Is gold truly universal, as is reputed by gold enthusiasts such as Jim Rickards?
The universality of gold is a tenet of many precious metal advocates, who hold that the noble metals represent ‘true-money’, in stark contrast to modern fiat currencies. From their perspective, a return to the gold-standard is almost an inevitability, and most, like Jim Rickards, perceive the belief in gold to be ubiquitous.
It is this last claim, that of gold’s ubiquity, that we intend to reconnoitre here. Today, there is a powerful tool available that provides us with a test-lab to do exactly that.
In this article, we delve into the Google Trends website, reviewing all the ‘gold’ related search results from all countries around the globe that were run through the Google search engine starting from the year 2004, when Google first started to comprehensively capture such data, up to the year that has just ended, 2022.
Each country-specific result has then been re-ordered relative to the population of the jurisdiction, with the results recalibrated in order to create an effective visual representation of the data.
From this tweaked data, we have created a series of ‘heat maps’, which serve to highlight the countries and regions in the world in which the passion for gold would seem to run strongest.
But first, let us step back for a moment, so as to sound out the Google Trends website and provide an overview as to how it functions.
Google Trends: An outline
The website known as Google Trends was an initiative of the multinational technology company of the same name that was released with little fanfare in 2009. The site essentially tells users the frequency with which a word or phrase has been searched, based on locality and time period, starting from the year 2004.(1)
Google Trends allows users to conduct searches using either key words, or on a topical basis, as in the screen shot displayed above. Here, a search has been run on the topic of gold: Chemical element. (2)
Inputting a specific search term into Google Trends will limit the search to that exact term, however running a ‘search by topic’ into Google Trends will encompass all variants of searches for a topic, including those entered in different languages. Searches can be conducted on a worldwide basis, or on a more localised, country-specific basis.
After running a search through Google Trends, the site will display a chart as well as a list accompanied by a map, spotlighting countries or regions within a country, all of which are ranked in an ordered list.
This lineup is based upon a score that is generated by Google Trends for each country or region, ranging from 100, for the location that tops the list, down to 1.
The score allocated by Google Trends is relative to all of the searches from the particular location within a particular timeframe.
In theory, at least, this should mean that the Google Trend results should not display any tilt towards larger, more populous countries, by dint of their higher search volumes, although as is evident in the results depicted in the screenshot above, there is some reason to suspect that the theory may not always play out in practice.
The shortfalls of Google
It is important to note that Google Trends has some notable blind spots. The most glaring of these simply lies in the fact that the Google search engine is not used everywhere.
The biggest ‘black-hole’ for Google is in China, where Baidu is overwhelmingly the dominant search engine. Google is also a secondary player in Russia, although the gap between the leading Russian search engine, Yandex, and Google is not nearly so vast as the gulf between Google and its Chinese counterpart.

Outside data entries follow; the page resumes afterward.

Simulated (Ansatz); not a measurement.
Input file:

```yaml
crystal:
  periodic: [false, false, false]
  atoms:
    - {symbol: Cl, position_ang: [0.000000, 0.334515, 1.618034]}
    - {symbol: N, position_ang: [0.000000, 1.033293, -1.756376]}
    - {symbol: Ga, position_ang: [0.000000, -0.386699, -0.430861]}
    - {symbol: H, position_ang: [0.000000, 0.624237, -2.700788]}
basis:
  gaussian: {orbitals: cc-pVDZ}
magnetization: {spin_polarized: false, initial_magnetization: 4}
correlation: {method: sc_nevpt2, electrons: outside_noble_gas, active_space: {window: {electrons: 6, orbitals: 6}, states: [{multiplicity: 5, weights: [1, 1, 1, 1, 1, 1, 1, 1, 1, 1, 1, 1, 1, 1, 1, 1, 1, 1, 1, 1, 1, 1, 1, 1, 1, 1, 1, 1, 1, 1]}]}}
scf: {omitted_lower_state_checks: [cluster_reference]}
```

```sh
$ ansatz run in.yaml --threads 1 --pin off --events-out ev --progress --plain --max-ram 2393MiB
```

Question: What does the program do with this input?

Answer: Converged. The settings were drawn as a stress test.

Unsurprisingly, Google Trends displays a strong bias towards areas where internet access is ubiquitous. Naturally, most Sub-Saharan African countries barely even register as a blip in the Google Trends data. Many people in these countries don’t have access to electricity, let alone internet connections.
For comparable reasons, it is problematic to compare a relatively poor developing country such as India with a developed country such as the United States. The Google Trends results are most meaningful when ‘apples’ are compared with ‘apples’.
Our object here is to employ the data produced by Google Trends to create a number of ‘heat maps’ for the search topic of gold, highlighting regions where the Google searches run hot, and those areas where the searches for this topic are more muted.
However, because our aim is to convey this information visually, we have taken an extra step to further enhance the results, by dividing the Google Trends result for each country into the total population for the country.
This introduces a deliberate slant towards the smaller, less populous, and less expansive countries, which make up the lion’s share of countries in the world. As a result of this tweak, countries with small populations, but which rank strongly in the search lineup for ‘gold’ glow with a red-hot intensity on our map, whereas the handful of populous countries, which would otherwise dominate and overshadow the smaller nations, tend to fade off into the background.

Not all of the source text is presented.